Source: Daily Guide Network

Makola “Kayayei” cry for shelter

Some female head porters at the Makola Market in Accra have called on city authorities and the Ministry of Gender, Children and Social Protection, to put up a building for them to prevent attacks by unscrupulous males in the night.

In an interview with CITY & BUSINESS GUIDE over the weekend in Accra, the head porters, popularly known as “Kayayei” noted that “there is no place for us to sleep. We sleep at the Tema Station and when it rains, we have to wait for the rains to stop before we mop the floors and pavements of the station to catch some sleep. Some of our colleagues even sleep in the “trotro” buses.”

Barikisu Adamu, aged 17, said she was advised by her sister, now aged 23, to venture into the trade.

“My sister visited us at home in the Northern Region about five years ago and I needed money at the time to buy school uniform. I was preparing to go to JSS 1. When I narrated my ordeal, she told me I could easily make profit as a head porter in Accra and return to our hometown and continue my school. But ever since I came to Accra, life has not been easy. All she told me were lies.”

On average, Barikisu earns GH¢8.00 daily. Out of this she spends GH¢2.00 on food and saves the remainder with a “susu” savings man who comes daily to collect them.

Explaining further, she said, “I want to go back to school someday.”

Two nursing mothers, Aishetu and Adiza, who are both aged 20 said, “We came to Accra with a friend who was already in the business and convinced us that we could make more money to help our families back at home at Tamale.

“We were into farming and things were not working right for us but since we came to Accra, life has become unbearable but at least we are able to make some money and remit some to our relatives back home. “We are able to make GH¢15 a day but since we taking care of our children, we spend about GH¢5 a day and save the rest.

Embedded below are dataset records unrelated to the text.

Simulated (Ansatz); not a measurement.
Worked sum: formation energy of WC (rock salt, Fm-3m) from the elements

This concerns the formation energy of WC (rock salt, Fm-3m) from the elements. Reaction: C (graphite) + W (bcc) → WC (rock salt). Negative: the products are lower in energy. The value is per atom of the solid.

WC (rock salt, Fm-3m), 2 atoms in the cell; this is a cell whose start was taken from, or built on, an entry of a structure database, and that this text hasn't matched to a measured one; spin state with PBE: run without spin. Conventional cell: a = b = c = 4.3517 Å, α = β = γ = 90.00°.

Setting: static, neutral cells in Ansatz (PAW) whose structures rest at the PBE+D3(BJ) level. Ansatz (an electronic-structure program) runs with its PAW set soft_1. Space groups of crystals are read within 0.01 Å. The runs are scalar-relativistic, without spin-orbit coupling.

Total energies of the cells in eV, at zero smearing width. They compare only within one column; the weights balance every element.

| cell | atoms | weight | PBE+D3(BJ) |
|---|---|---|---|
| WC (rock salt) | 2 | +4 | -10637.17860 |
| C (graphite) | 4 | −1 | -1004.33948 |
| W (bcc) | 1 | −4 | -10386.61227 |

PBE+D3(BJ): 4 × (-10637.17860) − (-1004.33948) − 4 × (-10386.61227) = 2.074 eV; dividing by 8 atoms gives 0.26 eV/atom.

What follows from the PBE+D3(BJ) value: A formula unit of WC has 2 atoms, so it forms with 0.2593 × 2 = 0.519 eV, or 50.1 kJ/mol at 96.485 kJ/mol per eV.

“We endure pain at night due to the heavy load. We spend some money on buying pain killers so we can wake up refreshed to go about our work the next day.”

“Nobody asked us to come to Accra and undergo suffering but if you are born into a poor family, these are some of the calamities that befall you. We are appealing to city authorities and the Ministry to consider the plight of our little ones and come to our aid even if for a token fee. We beg you Mr. President,” they said.